Before RUSSELL and HALL, Circuit Judges, and BUTZNER, Senior Circuit Judge.

Rodney Robinson, appellant pro se.

Thomas D. Bagwell, Assistant Attorney General, for appellee.


Rodney Robinson, a Virginia inmate, seeks to appeal the district court's denial of habeas corpus relief. Robinson, who was represented by counsel in the district court, sought to set aside his state court conviction of murder, rape and burglary on the grounds that (1) he was subjected to an illegal arrest; (2) his confession taken subsequent to the illegal arrest should have been excluded due to the violation of his Fourth Amendment rights; and (3) his confession was not voluntarily given.

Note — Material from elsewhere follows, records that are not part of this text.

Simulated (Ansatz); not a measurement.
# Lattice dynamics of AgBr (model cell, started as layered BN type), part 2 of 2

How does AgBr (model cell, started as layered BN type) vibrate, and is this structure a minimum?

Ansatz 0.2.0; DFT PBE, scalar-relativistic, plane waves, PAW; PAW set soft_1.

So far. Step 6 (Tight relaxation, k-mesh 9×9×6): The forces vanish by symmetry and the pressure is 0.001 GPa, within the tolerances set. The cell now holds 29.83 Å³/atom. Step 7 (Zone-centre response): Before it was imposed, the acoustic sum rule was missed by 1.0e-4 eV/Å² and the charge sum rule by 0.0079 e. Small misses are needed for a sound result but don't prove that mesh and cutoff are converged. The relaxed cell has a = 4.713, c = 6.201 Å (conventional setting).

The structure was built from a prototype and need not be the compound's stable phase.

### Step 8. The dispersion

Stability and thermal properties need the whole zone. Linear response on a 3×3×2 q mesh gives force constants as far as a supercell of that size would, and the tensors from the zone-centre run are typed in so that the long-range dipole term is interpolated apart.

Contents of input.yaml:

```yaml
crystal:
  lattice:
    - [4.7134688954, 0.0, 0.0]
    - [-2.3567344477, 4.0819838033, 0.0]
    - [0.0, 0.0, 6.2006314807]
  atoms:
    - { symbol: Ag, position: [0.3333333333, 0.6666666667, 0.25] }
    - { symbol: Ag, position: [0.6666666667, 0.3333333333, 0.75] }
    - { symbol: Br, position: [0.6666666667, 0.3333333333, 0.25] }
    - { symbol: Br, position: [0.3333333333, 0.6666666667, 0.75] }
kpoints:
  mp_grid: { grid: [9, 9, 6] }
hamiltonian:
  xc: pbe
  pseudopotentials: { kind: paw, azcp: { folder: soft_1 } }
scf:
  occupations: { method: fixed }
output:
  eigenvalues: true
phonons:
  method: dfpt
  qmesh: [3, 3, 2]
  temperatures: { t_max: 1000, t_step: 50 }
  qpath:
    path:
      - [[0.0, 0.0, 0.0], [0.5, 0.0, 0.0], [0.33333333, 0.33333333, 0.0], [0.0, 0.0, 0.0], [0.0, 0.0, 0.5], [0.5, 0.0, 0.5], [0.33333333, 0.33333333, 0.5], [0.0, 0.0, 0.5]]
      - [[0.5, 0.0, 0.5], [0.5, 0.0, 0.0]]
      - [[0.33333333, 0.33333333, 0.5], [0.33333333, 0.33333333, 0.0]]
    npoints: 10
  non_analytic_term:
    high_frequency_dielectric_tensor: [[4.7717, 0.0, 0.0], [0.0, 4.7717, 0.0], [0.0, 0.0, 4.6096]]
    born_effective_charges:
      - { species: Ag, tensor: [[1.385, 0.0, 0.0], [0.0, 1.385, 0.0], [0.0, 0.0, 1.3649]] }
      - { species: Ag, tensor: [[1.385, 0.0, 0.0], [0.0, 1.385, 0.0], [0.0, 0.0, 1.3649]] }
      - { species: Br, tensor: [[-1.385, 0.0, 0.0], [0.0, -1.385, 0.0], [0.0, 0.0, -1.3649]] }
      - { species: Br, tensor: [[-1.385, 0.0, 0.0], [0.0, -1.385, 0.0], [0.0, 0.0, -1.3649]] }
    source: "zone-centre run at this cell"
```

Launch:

Robinson's habeas petition was referred to a magistrate, pursuant to 28 U.S.C. § 636(b), who recommended that relief be denied on all three grounds. The only issue raised in Robinson's objections to the magistrate's report, and so the only issue presented for appellate review,*  is Robinson's contention that the magistrate erred in concluding that Stone v. Powell, 428 U.S. 465 (1976), barred consideration of the Fourth Amendment contentions raised in the first two claims. Robinson argued that the heavy case load which faced the Virginia Supreme Court prior to creation of the intermediate court of appeals prevented meaningful appellate review of the denial of his suppression motion, thereby denying him the full and fair opportunity to litigate his Fourth Amendment claims required by Stone v. Powell.

The district court, upon its de novo review of the issues raised in Robinson's objections, found the objections without merit and adopted the magistrate's recommendation in full. We similarly find without merit Robinson's contention that the Virginia courts did not provide a full and fair opportunity to litigate his Fourth Amendment claims. Accordingly, Stone v. Powell is properly applied to bar federal review of those claims.

Finding, therefore, no probable cause to appeal the district court's denial of habeas relief, we deny a certificate of probable cause and dismiss Robinson's appeal. We dispense with oral argument because the dispositive issues recently have been decided authoritatively.



See United States v. Schronce, 727 F.2d 91 (4th Cir.), cert. denied, 467 U.S. 1208 (1984) (adopting rule that appellant waives appellate review by failing to present to district court his objections to magistrate's recommended disposition). See, e.g., Praylow v. Martin, 761 F.2d 179, 180 n. 1 (4th Cir.), cert. denied, --- U.S. ----, 54 U.S.L.W. 3375 (Dec. 2, 1985) (applying Schronce rule). See generally Thomas v. Arn, --- U.S. ----, 54 U.S.L.W. 4032, 4034 (Dec. 4, 1985) ("by precluding appellate review of any issue not contained in objections, [the waiver rule] prevents a litigant from 'sandbagging' the district judge by failing to object and then appealing."